Catholics are not allowed to become Freemasons. My father was a Freemason for many years and rose to become Worshipful Master of his lodge. He suggested that I might like to join, but, being forbidden to do so, I declined.

It is sometimes suggested that the Freemasons are plotting to destroy the Catholic church. The subject came up for discussion the other day, as it does from time to time, and the case of Cardinal Bugnini is sometimes cited. Bugnini, an alleged Freemason, was the principal architect of the revised Catholic liturgy, which seems to have done the Catholic church no good at all.

Never having been associated with Freemasonry, I know little about it apart from what has been published by Freemasons themselves. It has been described by one as "a system of morality taught by role-playing in small-scale allegorical theatrics, with the addition of lectures and catechisms to which the candidate gives set answers to set questions."
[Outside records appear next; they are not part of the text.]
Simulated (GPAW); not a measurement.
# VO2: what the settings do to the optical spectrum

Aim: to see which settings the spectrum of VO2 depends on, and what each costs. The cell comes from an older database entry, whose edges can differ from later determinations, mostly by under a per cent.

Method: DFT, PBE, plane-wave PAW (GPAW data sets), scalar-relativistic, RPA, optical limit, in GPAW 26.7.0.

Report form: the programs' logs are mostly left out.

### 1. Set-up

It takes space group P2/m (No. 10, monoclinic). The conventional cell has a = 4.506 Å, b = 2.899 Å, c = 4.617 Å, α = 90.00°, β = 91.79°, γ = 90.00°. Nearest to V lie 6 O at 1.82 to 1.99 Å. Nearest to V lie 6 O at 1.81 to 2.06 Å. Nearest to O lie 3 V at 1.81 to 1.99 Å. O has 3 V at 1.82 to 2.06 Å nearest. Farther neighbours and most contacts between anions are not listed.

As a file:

Freemasonry has a mythic origin claiming to be descended from the masons who constructed the Temple of Solomon, and passed down via the Knights Templar to modern times. The rituals, known as "workings", are a representation of the ancient practices. Modern Freemasonry in English speaking countries appears to have taken shape, initially in Scotland, in the earlier years of the eighteenth century and is said to have drawn on ideas of the Enlightenment. Mozart, famously, was a Mason and, as The Magic Flute portrays, it seems that Wisdom was the highest ideal.

Freemasonry flourished in France as an Enlighenment movement in the eighteenth century and promoted notions of egalitarianism, which no doubt helped to nuture the ideas behind the French Revolution, when the Goddess of Wisdom was enshrined in the cathedral of Notre Dame. And of course it can be no accident that the currency of the United States carries masonic emblems.

There is a clearly a spritual content to Freemasonry, but because there are varieties of the practice, there will inevitably be different spritualities. All require a belief in a Deity and in the afterlife, and some require members to be Christians and have their origin in the Catholic refugee flight from Scotland in the seventeenth century. The spirituality has Gnostic and Rosicrucian elements.

So what does this mean for Catholics and the Catholic Church? The usual objection is that Freemasonry is esoteric - that is, members are initiated into the teachings of the organisation in a step-by-step manner, whereas the Catholic Church is an open path. But there is a good reason for this. Any ordinary academic subject is naturally pursued step-by-step. It is often the case that what is comprehensible to a student who has studied a discipline in the correct order will seem nonsensical if presented to a beginner. And Catholicism is not really an open system either, as the doctrines and dogmas of the Catholic Church, which make sense to a believer, appear nonsensical or oppressive to someone who has contact with them for the first time. Some of the teaching of the Catholic Church make no sense to anyone who has not experienced "conversion" and thereby received the "gift of faith". This is why the Catholic church comes under criticism for its views on all sorts of things, whereas to those who have received this gift of faith, they make complete sense.

Given this experiential dimension to Catholicism, it can reasonably be argued that it is itself gnostic, at least to the extent that Catholics have no need to become Freemasons. Should they feel drawn in that direction, they should make a more positive effort to commit themselves to their Catholicism. Were they to join, it would result in confusions and they should most certainly obey the teaching of the Church in this matter.

As to whether there is a plot to destroy the Catholic Church - it seems that Freemasonry encompasses a diversity of practices, some of which might possibly be anti-Catholic in sentiment. But as Catholics must not become Freemasons and what goes on in the Masonic rites is confidential, no trustworthy information will ever be revealed.

But there is no need to invoke the notion of a Masonic plot to account for the decline of the Catholic Church in Western Europe since 1960. The damage is self-inflicted and unfortunately continuing. The clergy responsible are going to have a lot to answer for. This is not a new thing; the Catholic hierarchy were reluctant to challenge the unjust status quo in eighteenth century Europe, thereby creating the breeding ground for the French Revolution. Even people like St Vincent de Paul seem not to have questioned the economic system which created the class of poor on which he and his patrician women associates lavished their charity.

There is no need to invoke conspiracy theory. The Catholic church comes under attack when Catholics stop proclaiming Christianity and conducting themselves as Christians.